The campaign for president in 2012 has once again raised the usually dormant issue of whether or not America was founded as a Christian nation. The assertion that it was has been declared almost unanimously by the Religious Right, and now with candidates Rick Santorum and Newt Gingrich making similar statements and voters claiming that President Obama is not really a Christian, we are once again engaged in this controversy.
The Religious Right assumes that even though no positive statement from the founders saying that we are a Christian nation can be found among the founding documents, they just assume that the Christian faith is the founding faith. And since no specific negative statement was found either, that is until 200 years later in 1997, there the argument stood.
The wonderful irony of the resolution of the controversy is that it has a Muslim source.
During the 1790s pirates along the Barbary coast in North Africa were harassing and attacking American shipping in the Mediterranean. After some negotiations with Tripoli, a peace treaty was signed in 1796. The treaty is a short document, only a little more than 800 words, but Article 11 makes a clear statement about the issue of a Christian founding. It reads as follows:
Art. 11. As the Government of the United States of America is not, in any sense, founded on the Christian religion; as it has in itself no character of enmity against the laws, religion, or tranquillity, of Mussulmen; and, as the said States never entered into any war, or act of hostility against any Mahometan nation, it is declared by the parties, that no pretext arising from religious opinions, shall ever produce an interruption of the harmony existing between the two countries.
When President John Adams proclaimed the treaty to the nation, his declaration said in part:
Now be it known, that I John Adams, President of the United States of America, having seen and considered the said Treaty do, by and with the advice and consent of the Senate, accept, ratify, and confirm the same, and every clause and article thereof.

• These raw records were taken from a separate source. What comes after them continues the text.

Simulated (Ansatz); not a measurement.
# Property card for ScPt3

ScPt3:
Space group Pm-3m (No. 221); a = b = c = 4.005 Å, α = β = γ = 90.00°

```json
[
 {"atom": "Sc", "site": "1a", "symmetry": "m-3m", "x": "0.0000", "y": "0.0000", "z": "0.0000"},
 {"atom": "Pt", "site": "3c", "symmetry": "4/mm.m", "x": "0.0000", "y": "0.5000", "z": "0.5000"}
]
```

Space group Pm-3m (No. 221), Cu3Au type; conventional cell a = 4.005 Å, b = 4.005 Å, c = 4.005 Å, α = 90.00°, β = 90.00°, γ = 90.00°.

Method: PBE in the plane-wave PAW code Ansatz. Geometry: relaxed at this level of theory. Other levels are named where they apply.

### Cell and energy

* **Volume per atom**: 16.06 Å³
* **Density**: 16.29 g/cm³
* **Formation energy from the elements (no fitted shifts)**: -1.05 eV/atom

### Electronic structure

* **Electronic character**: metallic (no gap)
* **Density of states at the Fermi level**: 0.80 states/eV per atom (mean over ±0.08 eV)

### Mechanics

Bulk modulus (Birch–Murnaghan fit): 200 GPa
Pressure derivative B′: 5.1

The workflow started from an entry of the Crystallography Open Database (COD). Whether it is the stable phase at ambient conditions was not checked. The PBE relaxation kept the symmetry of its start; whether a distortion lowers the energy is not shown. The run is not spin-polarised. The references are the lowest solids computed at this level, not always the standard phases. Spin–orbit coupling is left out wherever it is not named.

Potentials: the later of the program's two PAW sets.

Here is the negative statement that many have searched for in the writings of the founders, and, ironically, it appears in a treaty with a Muslim nation. The simple truth is that as a religion, Christianity is not in danger of being wiped out in America. There is no need, therefore, for its leaders to try and wrest control of the government in order to preserve its non-existent Christian source, or for that matter, to proclaim otherwise.
What could be clearer than "the United States of America is not, in any sense, founded on the Christian religion?" Even the phrase "in any sense" was seen as necessary to assert forever the principle of religious neutrality.